All you have to do is charge those expenses to whatever ASSET account you used for the home purchase itself. One caution, though...you must examine the closing costs carefully to determine their exact nature, and the proper treatment. I'll give you an example. Let's suppose at the closing you issued a check for $10,000. Let's say that $8,000 was for title insurance, and $2,000 was a real estate tax proration. You would charge the $8k to the ASSET account you used for the home purchase, and you would charge $2k to 'real estate tax expense', a P&L account (or in Quicken lingo, a CATEGORY). If you prefer, post a list of your closing costs and I'll tell you how to handle each one. And, please respond in the newsgroup, so others can learn something from this discussion.

Reply to
Z Man

Hi, Art.

Yep. We've discussed this here many times. I'm not much good at searching the archives, but follow John Pollard's lead and you should find at least a couple of threads per year. The short answer is to read that HUD statement and record what it says, line by line.

Here's the full text of a message I posted here on 11/06/2002:

Hi, Steve.

You should have received a closing statement from somebody when your purchase closed. That statement should be in the form of what we accountants call a "T-account". That is, there are two columns of numbers, and they both add up to the same total. One column (probably the left) shows all the amounts that are charged to you, starting with the actual purchase price of the property, plus loan fees and other closing costs, plus any refund checks issued to you if you deposited - or borrowed - more than enough to cover everything. In the other column are all the amounts credited to you, of which the loan amount is probably the largest, plus the earnest money, down payment and any other cash you put in to close the deal.

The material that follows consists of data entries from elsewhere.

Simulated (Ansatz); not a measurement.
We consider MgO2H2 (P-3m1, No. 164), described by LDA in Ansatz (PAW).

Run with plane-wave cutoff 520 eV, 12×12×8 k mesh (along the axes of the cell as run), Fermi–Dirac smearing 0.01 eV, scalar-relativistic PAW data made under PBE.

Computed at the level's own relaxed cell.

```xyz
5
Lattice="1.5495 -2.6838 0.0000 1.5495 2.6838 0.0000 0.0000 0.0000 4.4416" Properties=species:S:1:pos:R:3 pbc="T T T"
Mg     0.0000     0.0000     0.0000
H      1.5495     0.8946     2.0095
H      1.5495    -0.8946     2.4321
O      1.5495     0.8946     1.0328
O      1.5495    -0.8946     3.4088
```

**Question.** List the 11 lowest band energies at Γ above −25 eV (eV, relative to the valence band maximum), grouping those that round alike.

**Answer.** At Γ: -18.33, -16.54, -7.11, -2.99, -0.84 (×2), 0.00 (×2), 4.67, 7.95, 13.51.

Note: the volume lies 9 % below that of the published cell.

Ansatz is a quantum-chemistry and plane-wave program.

All this information can be intimidating, but just like a road map, you just take it one step at a time, don't skip any, and you'll get to where you need to be. ;

(Note that my email address has changed since then. And I've been retired for three more years, so my expertise is even more out of date.)

I've never used Quicken's House or Mortgage Account types (they are a fairly recent addition to the program and I haven't bought a home in 15 years), but the basic techniques are the same. Also, this particular quoted message involved rental property, but the principles are the same whether you are buying a first home, a second home or an investment property.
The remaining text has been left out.